I couldnt find anything on the community page about this product so I thought I would share. Its a neat idea, it would be handy to detect specifically who has walked into a room.
At first, I thought it was some kind of fancy motion sensor or I-beacon but it knows who you are by your smartphone. My problem is that at home, I don’t always carry my phone around when I walk from room to room.
OK, there’s a legitimate patent for a single sensor zone recognition device. (Well, N plus one, because if you only have one room, you’ll need two sensors to capture the exit event. )
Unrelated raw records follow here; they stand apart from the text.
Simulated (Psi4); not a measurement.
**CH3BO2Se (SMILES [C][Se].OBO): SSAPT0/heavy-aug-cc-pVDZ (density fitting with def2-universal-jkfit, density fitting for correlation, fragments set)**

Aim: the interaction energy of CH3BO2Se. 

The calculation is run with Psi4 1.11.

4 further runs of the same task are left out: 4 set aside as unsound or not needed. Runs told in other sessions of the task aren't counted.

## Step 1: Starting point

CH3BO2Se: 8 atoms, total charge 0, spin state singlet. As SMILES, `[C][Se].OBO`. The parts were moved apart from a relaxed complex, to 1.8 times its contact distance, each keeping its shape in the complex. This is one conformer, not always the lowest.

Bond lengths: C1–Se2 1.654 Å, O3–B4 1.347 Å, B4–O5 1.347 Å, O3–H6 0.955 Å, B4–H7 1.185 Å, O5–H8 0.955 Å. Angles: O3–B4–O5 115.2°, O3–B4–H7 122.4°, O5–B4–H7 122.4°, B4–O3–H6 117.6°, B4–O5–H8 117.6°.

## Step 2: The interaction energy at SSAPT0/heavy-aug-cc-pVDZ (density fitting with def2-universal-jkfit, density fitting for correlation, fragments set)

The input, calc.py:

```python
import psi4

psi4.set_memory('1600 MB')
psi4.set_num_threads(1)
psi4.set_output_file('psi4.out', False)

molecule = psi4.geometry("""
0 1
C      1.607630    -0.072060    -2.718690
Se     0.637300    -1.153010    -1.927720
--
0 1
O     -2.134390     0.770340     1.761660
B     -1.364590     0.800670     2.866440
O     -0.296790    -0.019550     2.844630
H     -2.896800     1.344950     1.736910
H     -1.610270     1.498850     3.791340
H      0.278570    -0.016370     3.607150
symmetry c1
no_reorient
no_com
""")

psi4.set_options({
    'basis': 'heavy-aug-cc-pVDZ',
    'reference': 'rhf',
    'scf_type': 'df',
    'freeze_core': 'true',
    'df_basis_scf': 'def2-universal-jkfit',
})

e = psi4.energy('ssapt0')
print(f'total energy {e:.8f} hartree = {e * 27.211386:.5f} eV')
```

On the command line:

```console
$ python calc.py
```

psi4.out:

The problem is the classic “hardware is hard.” They’re estimating delivery in ten months, my guess is they’ll miss that by quite a bit, just because pretty much everybody does.
I like the idea of it, I wish them a lot of luck, but personally I would wait until it was shipping to evaluate it. It’s just really hard to tell at this stage what it’s going to deliver.
JMO
good point, for some reason that hadn’t crossed my mind. I must subconsciously think of my phone as a third appendage…
Yeah unfortunately it might not make it to market like many crowd funding projects, they have only %20 of their goal with 2 months left.
Someday, we’ll probably get some kind of embedded chip just under our skin…
Some people have already done that with NFC chips. Personally, I wouldn’t, but I know people who have.
probably sooner than any of us might think…
Hm… this looks like a set of beacons with some very nice software around it.It looks a bit expensive to me though for what it is.
If you are a bit crafty you may something very similar yourself with a couple of beacons and Webcore.
The wearable beacon option has been discussed in the forums before. The specific one you pictured, from radius networks, can be purchased with a wristband and is popular for a big conventions.
There are a couple of issues with it besides the aesthetic ones. The first is that Beacons use Bluetooth and Bluetooth goes through walls. So it’s very hard to define a room the way human beings view them. The Beacon may not see any difference between the kitchen and the dining room next to it, or even the bedroom one floor up.
To get around that, beacon companies like estimote have developed zoning technology, but that requires three or four beacons per room, which gets pretty expensive.
The patent for the device being discussed in this thread is the ability to identify a zone with a single device. I’m not sure how they’re doing it, but it’s pretty cool as a concept.
At my house, as I mentioned before, I do have an IBeacon on my wheelchair and I use it to detect when I enter a 3 m zone around the wheelchair ramp by the front door. It works well for that, but of course having it attached to the wheelchair is convenient since I’m not going anywhere it doesn’t.
I keep forgetting to mention, but Zuli already has a patented single room presence detection that requires you to carry your phone. But it doesn’t have an open API or represent itself as a sensor. It triggers its own app. And it just turns on its own pocket socket, plus an integration with nest. It’s been available for purchase for about two years now.
It’s cool, but just not enough integration to be useful. And you still have to carry your phone around with you.
It looks like they finally made it to market, albeit a little later than promised.